Monday, August 03, 2020

The Myth of the White, European Jesus

There are many reasons to view the majority of evangelical Christians (and Southern Baptists) with disdain that extend beyond their support for the morally bankrupt sexual predator currently occupying the White House.  Chief among them is their racism - and hypocrisy.  For the most part they hate and dehumanize anyone who is not white, e.g., blacks, Native Americans, brown skinned Hispanics, South Asians, etc., and, of course peoples from the Middle East.  Meanwhile, they claim to worship a Jew from Palestine who based on historical and anthropological evidence  would have been brown skinned like today's Palestinians.  To avoid a similar incongruity white Europeans invented the myth that Christ was white even as they waged the Crusades against non-white Muslims. The myth has been taken up and maintained by today's evangelicals and Southern Baptist despite all the modern evidence that shows the lie of this treasured myth.  A column in the Washington Post looks ate the hypocrisy of these self-styled Jesus loving, non-white hating modern day Pharisees.  Here are column highlights:

Evangelical writer and radio host Eric Metaxas is one of those figures on the right who has been miniaturized by his association with President Trump. The author of a flawed but serious biography of Dietrich Bonhoeffer is more recently the co-author of the children’s book “Donald Builds the Wall!” From Dietrich to Donald is a fall of biblical proportions.

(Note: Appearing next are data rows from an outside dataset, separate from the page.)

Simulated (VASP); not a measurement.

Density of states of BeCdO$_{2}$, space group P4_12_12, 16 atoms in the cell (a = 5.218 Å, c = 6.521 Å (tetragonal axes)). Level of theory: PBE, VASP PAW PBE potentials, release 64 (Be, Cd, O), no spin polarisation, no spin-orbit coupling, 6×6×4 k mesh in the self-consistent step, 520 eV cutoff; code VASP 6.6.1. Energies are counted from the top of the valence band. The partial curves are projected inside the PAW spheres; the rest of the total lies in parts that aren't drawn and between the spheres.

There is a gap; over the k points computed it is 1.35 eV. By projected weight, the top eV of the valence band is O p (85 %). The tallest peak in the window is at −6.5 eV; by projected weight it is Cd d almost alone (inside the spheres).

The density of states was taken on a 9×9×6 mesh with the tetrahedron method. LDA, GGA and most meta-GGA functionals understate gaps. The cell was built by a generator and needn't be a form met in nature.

Now Metaxas has stirred controversy with a tweet contending (or assuming) that Jesus was White. His claim was made in reaction to news that the United Methodist Church is partnering with Robin DiAngelo, the author of “White Fragility,” to produce a video series on “Deconstructing White Privilege.” Metaxas’s response read in full: “Jesus was white. Did he have ‘white privilege’ even though he was entirely without sin? Is the United Methodist Church covering that? I think it could be important.”
 
[T]here is no context in which this statement makes historical or theological sense. In attempting to debunk the idea of white privilege, Metaxas employed a traditional affirmation of white supremacy.

There are admittedly no physical descriptions of Jesus in the Gospels. Traditions about his appearance, including the beard, arose more than a century after his death. But there is no doubt that he [Jesus] was a Jew from what we now know as the Middle East. The white, European Jesus of Western imagination is a fiction produced by those who could not imagine human perfection in any other form. “Whites simply couldn’t conceive of owing their salvation to a representative of what they considered an inferior race,” Robert P. Jones, chief executive of PRRI and the author of “White Too Long: The Legacy of White Supremacy in American Christianity” emailed me. “And a nonwhite Jesus would render impossible the intimate relationalism necessary for the evangelical paradigm to function: no proper white Christian would let a brown man come into their hearts or submit themselves to be a disciple of a swarthy Semite.”

Jesus not only looked like a Middle Eastern Jew; this identity also made him part of an oppressed, dispossessed group. A sense of Jewish powerlessness was the social context for his ministry, and his teaching reflected it.

Jesus offered little advice to the privileged, except to humble themselves and give their wealth away. He had much to say about the inherent value of the poor, the meek and the mourning. This message was one reason he suffered a brutal, unjust, suffocating death at the hands of public authorities. And many of his followers eventually died for resisting the edicts of emperors.

The Christian message has always been more easily and fully understood by those who lack social privilege — by those who see the face of a nonwhite Jesus.

Abolitionist Frederick Douglass provides an example. After his own conversion to Christianity, he quickly encountered the deep hypocrisy of Christians who justified white supremacy.

Douglass understood that the relationship between apostasy and slavery was not only individual but also structural. “The dealer gives his blood-stained gold to support the pulpit,” he continued, “and the pulpit, in return, covers his infernal business with the garb of Christianity.”

Even though Douglass often found “the Christianity of this land” depressing, he maintained great respect for “the Christianity of Christ,” which he regarded as a revolutionary doctrine of freedom and equality. The same Christ, he said, who “poured out his blood on Calvary, cared for my rights — cared for me equally with any white master.”

It is the great temptation of Christians in every time to shape their faith to fit their interests and predispositions rather than reshaping themselves to fit the gospel. This is what happened when Christians justified slavery, blessed the violent reimposition of white rule after the Civil War and sanctified segregation.

Now scandalous injustice has forced the examination of white supremacy in our lives and institutions. The Christianity of Christ has much to offer. Among White evangelicals, it needs better representatives than we have recently seen.

1 comment:

EdA said...

Thank you once again for differentiating between Christians, even evangelical ones, and Southern Baptists (and presumably Southern Methodists as well), who clearly are zealous worshippers at the altars of Baal and the Orange Calf.